9/15/2007

Up on a Rooftop

I spent the morning the other day up on the roof.  I don't go there often...New Years Eve to see the fireworks in the park and 4th of July.  But the other morning it was a clear mornings, sunny, windy and cool.  So I took the ol' beach chair and headed up.  Technically, we're not supposed to be up there, but someone in the building keeps a grill up there and a little table, someone else has run a power cord up for a radio or whatever (maybe a blender for margaritas!).

The photo above looks south, toward Staten Island/Coney Island.  You'll see at the top of the picture, Mr. Pigeon.  I didn't even see him when I took the shot!  He's such a show off!  Mr. Pigeon sleeps on the windowsill of the guest room, halfway tucked under the air conditioner.  It's most precarious, but he seems to make it work.  He arrives about 6:30pm, during the evening news.  We check in on each other's day as he grooms and gets ready to settle for the nite.  Last week he brought a friend, who is now roosting on the windowsill of an apartment in the house next door, one flight down.  As an FYI - the buildings are about 10' apart.

Last Sunday, I arrived at church and who was flying around inside by Mr. Pigeon!  He hung out until mass started, then flew back out the window.  He returned just as Father was finishing announcements at the close of mass.  Perched high up on one of the columns, overlooking the alter.  Show off!

If you walk to the front of the building, facing north, you can see midtown.  You can't see if too clearly in the picture below, but I get a beautiful view of the Empire State Building (just to the left of that tall building draped in black - that's the very old Williamsburgh Bank Building in lower Brooklyn that is being converted into condos and shops.  It's the area where they are using eminent domain to toss folks out of their apartments in order to build the new basketball arena for the Nets.

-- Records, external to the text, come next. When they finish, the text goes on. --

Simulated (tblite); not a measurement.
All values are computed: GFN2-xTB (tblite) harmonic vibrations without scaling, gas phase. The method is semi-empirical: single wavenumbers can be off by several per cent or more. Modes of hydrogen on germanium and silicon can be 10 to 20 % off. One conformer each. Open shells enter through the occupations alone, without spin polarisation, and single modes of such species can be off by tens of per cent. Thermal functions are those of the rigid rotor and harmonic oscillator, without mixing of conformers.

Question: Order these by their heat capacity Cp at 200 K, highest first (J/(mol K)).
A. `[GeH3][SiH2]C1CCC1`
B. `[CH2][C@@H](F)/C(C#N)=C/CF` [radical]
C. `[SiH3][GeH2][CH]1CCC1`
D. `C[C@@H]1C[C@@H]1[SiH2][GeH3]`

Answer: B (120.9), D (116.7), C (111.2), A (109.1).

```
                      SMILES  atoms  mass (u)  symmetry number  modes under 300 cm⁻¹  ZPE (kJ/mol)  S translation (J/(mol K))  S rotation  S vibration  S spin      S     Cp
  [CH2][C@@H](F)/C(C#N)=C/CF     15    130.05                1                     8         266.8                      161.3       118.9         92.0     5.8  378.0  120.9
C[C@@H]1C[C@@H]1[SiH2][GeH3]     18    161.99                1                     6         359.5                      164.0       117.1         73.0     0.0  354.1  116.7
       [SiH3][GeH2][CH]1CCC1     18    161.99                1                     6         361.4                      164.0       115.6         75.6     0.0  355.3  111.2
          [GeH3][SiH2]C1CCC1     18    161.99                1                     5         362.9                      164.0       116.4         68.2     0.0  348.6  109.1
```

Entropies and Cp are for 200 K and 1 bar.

So...up on my rooftop I finished off "Strivers Row" by Kevin Baker and journaled.  I really recommend Strivers Row and would gladly share it with any of you.  I think it's good to have read Ralph Ellison's Invisible Man or even The White Man's Burden by Winththrop D. Jordan before reading this.  Having an understanding of the issues of "yellow" blacks, "high" blacks, etc. really helps drive this historical novel home.

Essentially, it is the fictional life of Malcolm X when he was a young man, before finding religion.  But it's also a wonderful account of life in Harlem during the early 1940's, the issues facing black soldiers preparing to serve in WW II, and the religious community in Harlem at the time, dominated by Adam Clayton Powell Jr., minister of the Abyssinian Baptist Church.

On to the next book - a re-read of Wind in the Willows, a childhood classic!